Song Of The Day by Eric Berman – The Jukebox Series #18 – Richard Harris: “MacArthur Park” b/w “Didn’t We” – Dunhill 45 RPM Single D-4134 (O2/P2)







Song Of The Day by Eric Berman – The Jukebox Series #18 – Richard Harris: “MacArthur Park” b/w “Didn’t We” – Dunhill 45 RPM Single D-4134 (O2/P2)

“The Jukebox Series” focuses on the 80 records that inhabit my 1963 Seeburg LPC1 jukebox. I’ve had my jukebox (or as I like to call it “the prehistoric iPod”) for a little over twelve years and in that time I’d like to think that I’ve perfected the mix of 45s within.

Along with Glen Campbell and Art Garfunkel, Richard Harris was one of a handful of great interpreters of the songs of Jim Webb. When he wasn’t acting in films like A Man Called Horse, Camelot and, of course playing the part of Albus Dumbledore in the first few Harry Potter films, he made records. While most of his records were dreadful, his first album of Jim Webb songs called A Tramp Shining was a winner, including today’s jukebox classic “MacArthur Park.”

Who knows what was really going on in songwriter Jimmy Webb’s mind when he wrote the somewhat nonsensical lyrics to this song, but one thing for sure is that it is a classic brought to the upper regions of the charts not once, but twice.

The song has its roots in a twenty minute cantata that Webb wrote that ended with “MacArthur Park.” When the cantata was offered to producer Bones Howe for The Association to record, the group declined because they didn’t want to give up that big a chunk of their album to such a long track.

The inspiration for the song came from a breakup between Jim Webb and Susan Horton who worked across the street from MacArthur Park in the Westlake neighborhood of Los Angeles where the two would meet for lunch. The very same relationship also spawned Webb’s song “By The Time I Get To Phoenix.”

The “cake in the rain” lyric of the song was recently explained by Colin McCourt who used to work for the publisher of the song. When Webb heard that Susan Horton was getting married in MacArthur Park, he attended the wedding but hid in a gardener’s shed so as not to be noticed by the bride.  It began to pour during the ceremony and Webb saw the wedding cake through the rain running off the roof of the shed and it looked like it was melting.

The track was recorded at Armin Steiner’s Sound Recorders in Hollywood with backing from members of the Wrecking Crew including Hal Blaine on drums, Larry Knechtel on keyboards, Joe Osborn on bass and Mike Deasy on guitar, along with Jim Webb on harpsichord.

During the recording, Webb kept correcting Harris who continually uses the possessive form “MacArthur’s Park” throughout the song. After a while, Webb realized it was futile and let Harris have his way, resulting in many subsequent covers of the song carrying the incorrect possessive form in the lyrics. Like The Beatles’ “Hey Jude,” the single was also one of the longer songs to hit the top-ten of the singles charts during the late 1960s, clocking in at over seven minutes. The song also won a Grammy Award for Best Arrangement for Accompanying Vocalist in 1969.

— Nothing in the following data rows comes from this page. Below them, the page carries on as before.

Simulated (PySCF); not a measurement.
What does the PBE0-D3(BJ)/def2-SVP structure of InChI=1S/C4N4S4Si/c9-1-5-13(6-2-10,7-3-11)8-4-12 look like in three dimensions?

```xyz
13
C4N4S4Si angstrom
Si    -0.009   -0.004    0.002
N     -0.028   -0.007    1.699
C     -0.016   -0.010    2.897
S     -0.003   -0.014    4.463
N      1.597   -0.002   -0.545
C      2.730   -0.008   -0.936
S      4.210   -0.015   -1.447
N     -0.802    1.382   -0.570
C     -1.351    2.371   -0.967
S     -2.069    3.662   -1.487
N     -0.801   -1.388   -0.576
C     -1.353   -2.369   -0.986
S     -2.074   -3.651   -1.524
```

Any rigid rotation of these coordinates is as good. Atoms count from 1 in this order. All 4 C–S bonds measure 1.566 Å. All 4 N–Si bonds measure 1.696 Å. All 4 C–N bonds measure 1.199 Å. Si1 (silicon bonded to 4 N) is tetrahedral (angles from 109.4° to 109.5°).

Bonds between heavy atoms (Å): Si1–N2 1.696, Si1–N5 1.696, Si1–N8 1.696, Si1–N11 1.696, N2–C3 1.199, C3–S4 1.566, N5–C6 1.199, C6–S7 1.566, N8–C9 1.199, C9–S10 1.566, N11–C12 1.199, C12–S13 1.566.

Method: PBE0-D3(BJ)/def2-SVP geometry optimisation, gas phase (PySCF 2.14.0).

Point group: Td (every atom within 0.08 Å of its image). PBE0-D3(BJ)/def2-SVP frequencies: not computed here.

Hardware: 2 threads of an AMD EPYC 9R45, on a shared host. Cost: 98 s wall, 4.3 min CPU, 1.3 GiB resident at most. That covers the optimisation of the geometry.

The single was released in 1968 and reached the number two slot on the charts. It was subsequently covered by artists as diverse as Donna Summer (who took it to the top of the charts in 1978 with her disco version), Frank Sinatra, Waylon Jennings, Liza Minnelli, The 5th Dimension, The Supremes, Justin Hayward (of The Moody Blues), Ferrante & Teicher, Maynard Ferguson, Stan Kenton, Woody Herman and “Weird Al” Yankovic, who parodied it with his version “Jurassic Park.”

The flip of the single, “Didn’t We” was the opening track to A Tramp Shining, Harris’ album of Jim Webb compositions.  Reviewer Bruce Eder had the following to say about this song:  “Harris treaded onto Frank Sinatra territory here, and he did it with a voice not remotely as good or well trained as his, yet he pulled it off by sheer bravado and his ability as an actor, coupled with his vocal talents.” (Allmusic) The song was covered by a whole host of pop vocalists during the sixties and seventies including Frank Sinatra, Barbra Streisand, Thelma Houston, Matt Monroe and Jim Webb.